Posted by Naomi Finch at 26/09/2012 10:16:50
Isn't it funny the things people keep, either as keepsakes or because they “may come in handy”?
The other day, in the bottom drawer of Gramps' bookcase I found, amongst other strange and very old things, a bag of old knitting and crochet needles. Some were even in their original paper packaging from the 1940s. Now, I know Gramps has never had a penchant for knitting or crocheting. So I was curious as to how he came to have them – and why he still had them in 2012?
He told me they belonged to his mother, which shouldn't have surprised me as some of his furniture belonged to her too. Like the dressing table in his bedroom which still holds a cut glass trinket tray and an empty perfume atomiser sat on one of the lace doilies. I do chuckle as I clean it every week, as it looks so out of place in a man’s room. However, it does make me stop for a moment and remember her, and other lost loved ones, so it serves at least one purpose. She too lived to a ripe old age. I think I was about four when she passed away. I do remember that she lived with Gramps and Grandma, or did they live with her? I'm not actually sure. I'll have to ask him about that one. He was an only child, which I think was fairly unusual for his generation, hence he has her possessions.
Anyway, back to the knitting needles. Gramps couldn't recall a time when he had ever needed to use them, at least in the last 30 years anyway. But he maintained that they may yet come in handy. What for, though, he couldn't say. But he told me I should put them back where I found them, unless I wanted to use them (er, no thanks Gramps). What is it that makes someone keep something so useless to them? Is it a man thing, a generation thing or sentimentality? I suspect all three in Gramps’ case.

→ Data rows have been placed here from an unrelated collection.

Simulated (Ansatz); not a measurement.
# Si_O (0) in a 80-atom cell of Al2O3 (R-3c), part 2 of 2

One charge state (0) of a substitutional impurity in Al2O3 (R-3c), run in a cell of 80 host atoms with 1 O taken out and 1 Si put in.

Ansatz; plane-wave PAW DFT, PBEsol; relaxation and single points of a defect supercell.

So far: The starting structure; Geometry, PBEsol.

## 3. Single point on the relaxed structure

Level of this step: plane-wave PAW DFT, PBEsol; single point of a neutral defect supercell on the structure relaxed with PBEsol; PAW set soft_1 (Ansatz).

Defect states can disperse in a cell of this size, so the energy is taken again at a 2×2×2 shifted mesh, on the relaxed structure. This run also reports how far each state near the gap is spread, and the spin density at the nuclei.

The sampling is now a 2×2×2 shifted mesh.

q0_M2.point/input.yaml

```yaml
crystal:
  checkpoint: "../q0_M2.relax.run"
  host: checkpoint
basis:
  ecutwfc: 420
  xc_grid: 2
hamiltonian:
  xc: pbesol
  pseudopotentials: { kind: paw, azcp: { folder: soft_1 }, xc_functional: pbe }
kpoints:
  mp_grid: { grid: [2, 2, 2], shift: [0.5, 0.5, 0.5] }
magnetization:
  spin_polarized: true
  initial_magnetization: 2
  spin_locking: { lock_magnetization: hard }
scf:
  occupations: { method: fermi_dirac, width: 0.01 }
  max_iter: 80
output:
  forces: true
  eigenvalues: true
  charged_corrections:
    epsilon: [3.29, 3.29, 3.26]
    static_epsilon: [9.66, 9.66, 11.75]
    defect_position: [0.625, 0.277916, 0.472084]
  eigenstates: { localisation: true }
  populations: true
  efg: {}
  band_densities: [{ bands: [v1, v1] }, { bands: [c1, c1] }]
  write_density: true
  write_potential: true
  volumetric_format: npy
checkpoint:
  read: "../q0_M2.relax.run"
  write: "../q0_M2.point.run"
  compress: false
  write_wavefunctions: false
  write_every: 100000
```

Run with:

I also came across another keepsake of Gramps, which was very personal to me. One I didn’t even know about. In fact Gramps had forgotten about it, until he re-read it. In a tatty, brown, fusty smelling envelope I found a letter to Gramps from the local newspaper dated July 1969. It was from the editor advising him that he regretted that he couldn't accept his submission for publication and was returning it to him. Reading on I realised it was a poem, and it was about me.
"Address to a newborn grandchild
1st July 1969.
No bannered trumpets' strident call for you, the day a prince was crowned.
No thousands there, but those who saw, comment you proudly held your day.
Yes, you gave voice, proclaimed your liege, around a crown of jewels soft and tender, seen in their eyes of azure, vert and gules.
Upon your cheek, your hands albeit unconsciously, held twixt theirs, was placed a kiss of sweet parental fealty, to symbolise for everyone your guidance and protection.
No great speech within those walls of mellowed stones wherein began the lives of many, but in one accord of many tongues they say, Amen, a princess for our home."
How proud must he have been on the day I was born! And what a shame it was never published and has been kept in a draw for the last 43 years. Well, it’s published now Gramps! I don’t even know what some of the words mean, but I understand the sentiment completely. I’m going to type it up and frame it as a keepsake. Call me sentimental, but I may even use the knitting needles to make the frame.